Below are the promised cross-validation results for LingPipe. They’re produced by LingPipe’s own test suite rather than by my own (cruder) methods, but there’s no reason to suspect that these numbers shouldn’t be directly comparable to my earlier results for MorphAdorner.
So, without delay, the out-of-the-box numbers:
Accuracy on unknown tokens: 71%
That’s using 5-grams; compiled models are about 6 MB. With a cache and 8-grams (producing 16 MB models), things are about the same:
Beams Acc Unk Speed (tokens/s)* 10 .961 .683 29K/s 14 .963 .694 28K/s 20 .967 .699 27K/s 28 .970 .699 18K/s 40 .970 .699 5K/s
* See note below on speed; my own are a bit lower, because my machine is slower.
Note, as Bob did in an email to me, that overall accuracy in this case is very slightly higher, but that it actually does a little bit worse on unknown tokens.
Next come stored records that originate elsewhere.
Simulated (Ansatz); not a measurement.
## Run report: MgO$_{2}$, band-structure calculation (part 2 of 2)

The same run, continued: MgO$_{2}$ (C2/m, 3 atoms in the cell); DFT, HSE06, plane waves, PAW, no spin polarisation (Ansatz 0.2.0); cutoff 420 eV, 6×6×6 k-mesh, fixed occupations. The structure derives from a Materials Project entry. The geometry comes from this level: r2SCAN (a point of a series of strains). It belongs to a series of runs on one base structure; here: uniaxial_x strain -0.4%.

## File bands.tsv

For reference, recall that MorphAdorner (with the potential benefit of running over training data produced in conjunction with one of its predecessors, hence likely to do a bit better on tokenization; Martin or Phil, correct me if I’m wrong about this) was 97.1% accurate when restricted to a lexicon derived solely from the cross-validation data. Unfortunately I don’t have figures for MorphAdorner’s performance on unknown tokens.
Takeaway point: This looks to me, for practical purposes, like a dead heat as far as accuracy goes.
Next up, a comparison of overall bag of tags statistics.
[Note: The numbers above are from Bob’s report to me. I’ve tried to rerun them on my machine, but have had trouble getting the cross-validation run to finish. It keeps dying at apparently random spots after many successful fold iterations with a Java error (not out of memory, but something about a variable being out of range). So I don’t have full numbers from my own trial. But the process goes more than far enough to suggest that the numbers above are reasonable and repeatable; I see very similar accuracy figures for each fold over many folds and with different fold sizes. My speeds are lower (about half the numbers given above, consistent with what I’ve seen for LingPipe on this computer in the past) since my machine is slower, but show a similar pattern: consistent through 14 or 20 beams, slowing at 20 or 28, and down by 3x or 4x at 40, with accuracy leveling off at 20 or 28 beams (which looks to be the speed/accuracy sweet spot). In any case, I’m satisfied with the way things stand and don’t see much reason to look into this further.]